Hacker News new | ask | show | jobs
by bluGill 3266 days ago
Because that would require longer instructions and thus more memory.

Instructions on a CPU are something like to following (this is based on MIPS since x86 is a mess) The first 6 bits are the instruction, the rest is command specific. For add the next 12 would be 4 bits for each of the source registers and then the destination register and then various flags (overflow for example).

If instead they only worked on memory they would have a lot more possible instructions - but there isn't enough room on CPUs to design that many instructions anyway so who cares, followed by the all three memory addresses. This means that every CPU instruction needs to read 3 times as much memory before doing anything. Worse, most of those are pointers: when you compile the code you don't know the location of those address, so in most cases it is read the instruction from the program, then go back to the stack to read the address of the next values, then read those locations. That is a lot of memory access and memory access is expensive. Of course as you can say you can just use caching, but cache is expensive and now you need to add 3 times as much - this is too big for the fast level one cache so now you are expanding level two cache and seeing a lot more cache misses in the level one cache.

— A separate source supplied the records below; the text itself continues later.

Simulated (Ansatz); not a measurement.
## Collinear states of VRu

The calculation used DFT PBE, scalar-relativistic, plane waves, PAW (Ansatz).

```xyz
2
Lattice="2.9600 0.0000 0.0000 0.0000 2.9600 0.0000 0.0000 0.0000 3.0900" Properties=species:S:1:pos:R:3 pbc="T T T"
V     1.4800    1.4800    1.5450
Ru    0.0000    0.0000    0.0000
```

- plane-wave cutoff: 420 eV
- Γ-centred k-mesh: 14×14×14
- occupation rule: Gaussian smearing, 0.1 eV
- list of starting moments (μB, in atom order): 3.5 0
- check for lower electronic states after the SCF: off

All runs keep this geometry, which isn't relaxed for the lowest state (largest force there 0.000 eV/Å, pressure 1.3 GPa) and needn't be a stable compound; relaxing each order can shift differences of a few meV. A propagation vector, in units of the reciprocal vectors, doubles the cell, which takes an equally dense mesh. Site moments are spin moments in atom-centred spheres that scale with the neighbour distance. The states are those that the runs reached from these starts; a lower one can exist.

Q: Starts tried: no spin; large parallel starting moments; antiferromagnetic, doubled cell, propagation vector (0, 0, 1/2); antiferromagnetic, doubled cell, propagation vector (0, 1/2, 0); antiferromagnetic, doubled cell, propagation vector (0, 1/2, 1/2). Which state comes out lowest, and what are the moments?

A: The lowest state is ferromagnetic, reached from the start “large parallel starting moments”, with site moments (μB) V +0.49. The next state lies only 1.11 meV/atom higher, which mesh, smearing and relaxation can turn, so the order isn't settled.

The above would all be okay, but it turns out that given enough registers (x86 fails here) in most cases you are operating on the same set of values all the time, (indeed the stack locations each of the above is referring too is probably a small set of variables) so if the compiler is careful it can manage all that. The compiler has better information on when things need to be committed to memory anyway so let it handle that.

1 comments

Not really. The TMS9900 [1] used memory as registers and had a fairly compact instruction set. Yes, it does have registers, but only three (a program counter, a status register, and a pointer to the current "register set" in memory). At the time, it was regarded as a slow machine, probably because of all the memory-to-memory operations.

[1] https://en.wikipedia.org/wiki/Texas_Instruments_TMS9900

Sure, this is one technique. You could also, akin to jump instructions, have a concept of data locality, versus instruction locality. You can do this is a lot of ways without resorting to something like segmentation, which everybody hates. Trivial would be something like a current "data pointer", which would see useful implicit updates, and well as explicit ones (akin to a long jump).